Tokyo, Next Year
Three months in Tokyo and I came back realizing how completely false most Western writing about Japan actually is. Not false as in intentionally dishonest. False as in radically incomplete. Every English-language blog, every magazine that touches Japanese culture goes straight for anime, manga, weird video games, the strangest television shows. If it’s sexual and bizarre and anime-shaped, it gets written about. Everything else just disappears.
What I actually saw there was a whole different country. Really good photographers working on real projects. Young designers thinking carefully about how people move through space, about objects, about materials. Artists whose practice had nothing to do with tentacles or AKB48 or whatever’s trending. There’s a visual culture there—a real scene, real work—that simply doesn’t show up in English because it’s not weird enough. It won’t get clicks.

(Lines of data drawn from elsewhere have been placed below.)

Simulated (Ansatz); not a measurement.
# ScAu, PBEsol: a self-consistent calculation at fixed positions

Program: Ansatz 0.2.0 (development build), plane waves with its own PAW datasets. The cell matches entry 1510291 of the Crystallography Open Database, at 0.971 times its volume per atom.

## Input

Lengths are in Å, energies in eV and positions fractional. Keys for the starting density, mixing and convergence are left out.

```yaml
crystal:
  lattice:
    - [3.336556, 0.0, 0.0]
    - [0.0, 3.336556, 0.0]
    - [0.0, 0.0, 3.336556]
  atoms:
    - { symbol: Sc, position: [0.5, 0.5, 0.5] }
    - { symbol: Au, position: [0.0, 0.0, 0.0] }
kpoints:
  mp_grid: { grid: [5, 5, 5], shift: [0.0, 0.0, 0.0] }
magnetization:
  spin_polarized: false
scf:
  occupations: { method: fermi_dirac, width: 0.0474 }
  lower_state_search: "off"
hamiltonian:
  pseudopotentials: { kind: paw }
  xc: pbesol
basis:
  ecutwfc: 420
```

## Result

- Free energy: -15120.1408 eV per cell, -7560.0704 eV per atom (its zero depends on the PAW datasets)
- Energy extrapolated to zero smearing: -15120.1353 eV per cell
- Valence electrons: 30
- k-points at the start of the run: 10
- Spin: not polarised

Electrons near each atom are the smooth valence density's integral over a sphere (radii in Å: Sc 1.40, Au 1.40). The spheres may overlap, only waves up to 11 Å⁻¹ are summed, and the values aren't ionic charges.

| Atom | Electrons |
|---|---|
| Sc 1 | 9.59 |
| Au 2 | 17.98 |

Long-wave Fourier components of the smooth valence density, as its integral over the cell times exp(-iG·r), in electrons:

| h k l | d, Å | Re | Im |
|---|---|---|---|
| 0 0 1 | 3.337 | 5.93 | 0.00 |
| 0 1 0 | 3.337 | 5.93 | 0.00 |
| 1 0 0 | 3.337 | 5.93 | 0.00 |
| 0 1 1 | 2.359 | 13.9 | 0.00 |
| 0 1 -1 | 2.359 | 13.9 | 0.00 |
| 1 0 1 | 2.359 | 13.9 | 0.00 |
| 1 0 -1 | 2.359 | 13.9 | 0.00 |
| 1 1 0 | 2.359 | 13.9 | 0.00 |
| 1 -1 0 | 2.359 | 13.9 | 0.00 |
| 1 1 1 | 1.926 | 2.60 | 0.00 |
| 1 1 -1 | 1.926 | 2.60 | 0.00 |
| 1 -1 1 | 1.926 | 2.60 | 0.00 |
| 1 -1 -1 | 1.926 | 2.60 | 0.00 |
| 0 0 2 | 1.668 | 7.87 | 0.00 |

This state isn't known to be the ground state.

I’m moving back to Tokyo next year. Partly because I want to live there, but also because I can’t stop thinking about that gap. There’s a whole side of Japanese culture that nobody I know has ever read about, and I’m curious what else I’m missing by only reading the weird shit that travels. So I’m starting Friends in Tokyo with Sari and a couple others. Same idea: document what’s actually happening. Cover shows in Tokyo, music from Osaka, find photographers and designers and artists doing work that doesn’t fit the insane anime country
narrative. Interview people who’ve left Japan and landed elsewhere. Just point at what’s there.
We’re already publishing. If you’re tired of the same anime-and-tentacles version of Japan that every blog covers, it exists. If you’re not, that’s fine too. The basic thing is: I went to Tokyo for three months, saw a place that looked nothing like what I’d been reading about, and now I want to document it differently. That’s Friends in Tokyo.